In spite of the Basorun of Abeokuta, Somoye’s official apology, the Ifole Uprising of 1867 led to the loss of the first Nigerian newspaper, Iwe Irohin, and the transfer of Grammar School, Training institution and the Yoruba Missionary Headquarters to Lagos. This portends a major set back to the progress of education in Abeokuta until another forty-one years when the local Abeokuta church had to re-establish a secondary school by itself. When in 1875, the Reverend Townsend and his wife finally re-entered Abeokuta, they were warmly received by the major elements of the town who reiterated the expulsion of the missionaries had brought no progress but blight on the tribe.
Absorption into Nigeria
Following the anti-Christian outbreak, Abeokuta had suffered for many power tussles among titleholders and strongmen of the Egba kingdom. The town had particularly fallen into disorder with imbalance in titles among the four sections of the kingdom and the appropriation of revenues by the already titled strongman who was likely to succeed the late de facto ruler of Egba land, Basorun Mogaji Ogundeyi who reigned after successive tenures of Sodeke who led the entire tribe to the new site, and Okukenu, the first King of Ake (Alake) after the mass migration, and Somoye, and Ademola whose leadership was contested, and Oyekan his contender, and Oluwaji who achieved nothing, and Osokalu who shared his authority with three lieutenants, among whom was Basorun Mogaji, whose death in 1897, led to another political impasse in which the Balogun Aboaba aspired to appropriate the already abused title and revenue of the land to himself. Aboaba’s ambition had particularly miffed the Lagos colonial Governor, McCallum who arranged to assert the authority of the Alake, Osokalu, over Aboaba or any Bashorun to follow. Through the recommendation of the Governor, the four kings of Abeokuta for the first time soared above restrictive superstition on January 26, 1898 to meet and shake hands. Aboaba was banished and a re-organized government called the Egba United Government under the Alake was formed. The first Alake had been selected in 1854 with the advice of Townsend, and had been accepted, after wide consultations, as the premier among Egba Kings.

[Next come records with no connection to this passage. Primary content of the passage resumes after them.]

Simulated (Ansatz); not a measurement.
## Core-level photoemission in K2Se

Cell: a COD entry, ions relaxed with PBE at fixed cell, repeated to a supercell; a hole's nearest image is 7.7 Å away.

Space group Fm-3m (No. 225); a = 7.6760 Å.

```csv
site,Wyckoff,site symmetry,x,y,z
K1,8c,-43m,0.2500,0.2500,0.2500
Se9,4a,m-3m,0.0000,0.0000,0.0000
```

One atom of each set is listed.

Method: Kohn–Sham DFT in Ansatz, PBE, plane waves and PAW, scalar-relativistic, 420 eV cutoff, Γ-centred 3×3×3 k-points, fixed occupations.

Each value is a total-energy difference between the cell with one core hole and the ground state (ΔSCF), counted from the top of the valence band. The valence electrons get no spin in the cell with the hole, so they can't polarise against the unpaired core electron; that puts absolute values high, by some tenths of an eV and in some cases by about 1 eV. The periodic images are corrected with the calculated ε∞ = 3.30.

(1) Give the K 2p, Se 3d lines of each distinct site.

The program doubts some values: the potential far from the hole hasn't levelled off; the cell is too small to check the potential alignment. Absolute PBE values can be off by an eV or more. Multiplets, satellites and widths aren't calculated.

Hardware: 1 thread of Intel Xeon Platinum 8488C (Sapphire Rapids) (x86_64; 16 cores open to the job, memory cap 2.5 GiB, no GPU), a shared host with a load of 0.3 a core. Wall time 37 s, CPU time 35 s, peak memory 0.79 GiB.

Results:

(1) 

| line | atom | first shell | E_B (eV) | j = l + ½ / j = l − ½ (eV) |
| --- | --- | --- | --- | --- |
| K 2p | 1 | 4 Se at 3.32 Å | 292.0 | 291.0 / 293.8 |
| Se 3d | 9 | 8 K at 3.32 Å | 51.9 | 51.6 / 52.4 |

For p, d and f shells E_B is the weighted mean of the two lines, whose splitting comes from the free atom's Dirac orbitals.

Although the British agent, Sir Gilbert Carter asserted Egba’s independence in the treaty of 1893 under the Alake, the practicability of this was tested on a few occasions such as the 1901 Itori uprising, the riot of Kemta that followed two years later, and the anti-Alake meetings of 1908 which led to lost of lives just like the 1914 Ijemo land dispute. To maintain law and order in the Egba kingdom, it was proposed that the country officially come under British protection. Native administration was entrusted to the Alake, subject to the control of the Governor of the Colony and Protectorate of Nigeria.